It seems totally unreasonable to withhold information from AIXI that would be given to any other agent facing the Newcomb's problem scenario.

First of all, for any decision problem it's an implicit assumption that you are given sufficient information to have a very high degree of certainty about the circumstances of the problem. If presented with the appropriate evidence, AIXI should be convinced of this. Indeed, given its nature as an "optimal sequence-predictor", it should take far less evidence to convince AIXI than it would take to convince a human. You are correct that if it was presented Newcomb's problem repeatedly then in the long run it should eventually try one-boxing, but if it's highly convinced it could take a very long time before it's worth it for AIXI to try it.

Now, as for an assumption of causality, the model that AIXI has of the agent/environment interaction is based on an assumption that both of them are chronological Turing machines---see the description here. I'm reasonably sure this constitutes an assumption of forward causality.

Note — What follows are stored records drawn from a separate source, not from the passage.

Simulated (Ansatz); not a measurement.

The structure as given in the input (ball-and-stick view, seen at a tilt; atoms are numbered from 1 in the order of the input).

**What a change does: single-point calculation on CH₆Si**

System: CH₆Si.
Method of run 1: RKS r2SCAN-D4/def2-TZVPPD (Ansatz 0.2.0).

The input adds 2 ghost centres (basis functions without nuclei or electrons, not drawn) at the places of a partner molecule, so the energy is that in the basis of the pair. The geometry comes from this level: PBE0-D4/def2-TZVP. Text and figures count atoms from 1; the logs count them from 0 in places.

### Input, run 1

Similarly, what AIXI would do in Newcomb's problem depends very specifically on its notion of what exactly it can control. Just as a CDT agent does, AIXI should understand that whether or not the opaque box contains a million dollars is already predetermined; in fact, given that AIXI is a universal sequence predictor it should be relatively trivial for it to work out whether the box is empty or full. Given that, AIXI should calculate that it is optimal for it to two-box, so it will two-box and get $1000. For AIXI, Newcomb's problem should essentially boil down to Agent Simulates Predictor.

Ultimately, the AIXI agent makes the same mistake that CDT makes - it fails to understand that its actions are ultimately controlled not by the agent itself, but by the output of the abstract AIXI equation, which is a mathematical construct that is accessible not just to AIXI, but the rest of the world as well. The design of the AIXI algorithm is inherently flawed because it fails to recognize this; ultimately this is the exact same error that CDT makes.

Granted, this doesn't answer the interesting question of "what does AIXI do if it predicts Newcomb's problem in advance?", because before Omega's prediction AIXI has an opportunity to causally affect that prediction.